I was on a plane this weekend, and I was chatting with the woman sitting next to me about an upcoming writer’s strike. “Do you really think you’re mistreated?” she asked me.
That’s not the issue at stake here. Let me tell you a little something about “minirooms.”
Minirooms are a way of television writing that is becoming more common. Basically, the studio will hire a small group of writers, 3-6 or so, and employ them for just a few weeks. In those few weeks (six weeks seem to be common), they have to hurriedly figure out as much about the show as they can – characters, plots, outlines for episodes. Then at the end of the six weeks, all the writers are fired except for the showrunner, who has to write the entire series themselves based on the outlines.
This is not a widespread practice, but it has become more common over the past couple of years. Studios like it because instead of paying for a full room for the full length of the show, they just pay a handful of writers for a fraction of the show. It’s not a huge problem now, but the WGA only gets the chance to make rules every three years – if we let this go for another three years and it becomes the norm? That would be DEVASTATING for the tv writing profession.
Do I feel like I’m mistreated? No. I LOVE my job! But in a world of minirooms, there is no place for someone like me – a mid-level writer who makes a decent living working on someone else’s show (I’d like to be a showrunner someday, but for now I feel like I still have a lot to learn, and my husband and I are trying to start a family so I like not being support rather than the leader for now). In a miniroom, there are only two levels – the handful of glorified idea people who are already scrambling to find their next show because you can’t make a decent living off of one six-week job (and since there are fewer people per room, there are fewer jobs overall, even at the six-week amount), and the overworked, stressed as fuck showrunner who is going to have to write the entire thing themselves. Besides being bad for me making a living, I also just think it’s plain bad for television as an art form – what I like about TV is how adaptable it is, how a whole group of people come together to tell a story better than what any of them could do on their own. Plus the showrunner can’t do their best work under all of that pressure, episode after episode, back to back. Minirooms just…fucking suck.

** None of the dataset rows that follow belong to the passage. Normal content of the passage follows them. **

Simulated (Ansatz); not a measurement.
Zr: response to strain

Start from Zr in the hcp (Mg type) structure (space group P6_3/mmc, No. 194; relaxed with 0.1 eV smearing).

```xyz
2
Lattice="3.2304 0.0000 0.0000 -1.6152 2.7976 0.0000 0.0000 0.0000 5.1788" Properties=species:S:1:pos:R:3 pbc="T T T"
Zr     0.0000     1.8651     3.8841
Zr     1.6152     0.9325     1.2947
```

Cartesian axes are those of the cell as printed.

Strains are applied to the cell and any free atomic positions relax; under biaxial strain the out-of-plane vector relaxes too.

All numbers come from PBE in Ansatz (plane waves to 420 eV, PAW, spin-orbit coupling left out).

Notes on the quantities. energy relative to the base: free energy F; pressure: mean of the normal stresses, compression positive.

The WGA is proposing two things to fix this – a rule that writers have to be employed for the entire show, and a rule tying the number of writers in the room to the number of episodes you have per season. I don’t think it’s unreasonable. It’s the way shows have run since the advent of television. It’s only in the last couple of years that this has become a new thing. It’s exploitative. It squeezes out everyone except showrunners and people who have the financial means to work only a few months a year. It makes television worse. And that is the issue in this strike that means everything to me, and that is why I voted yes on the strike authorization vote.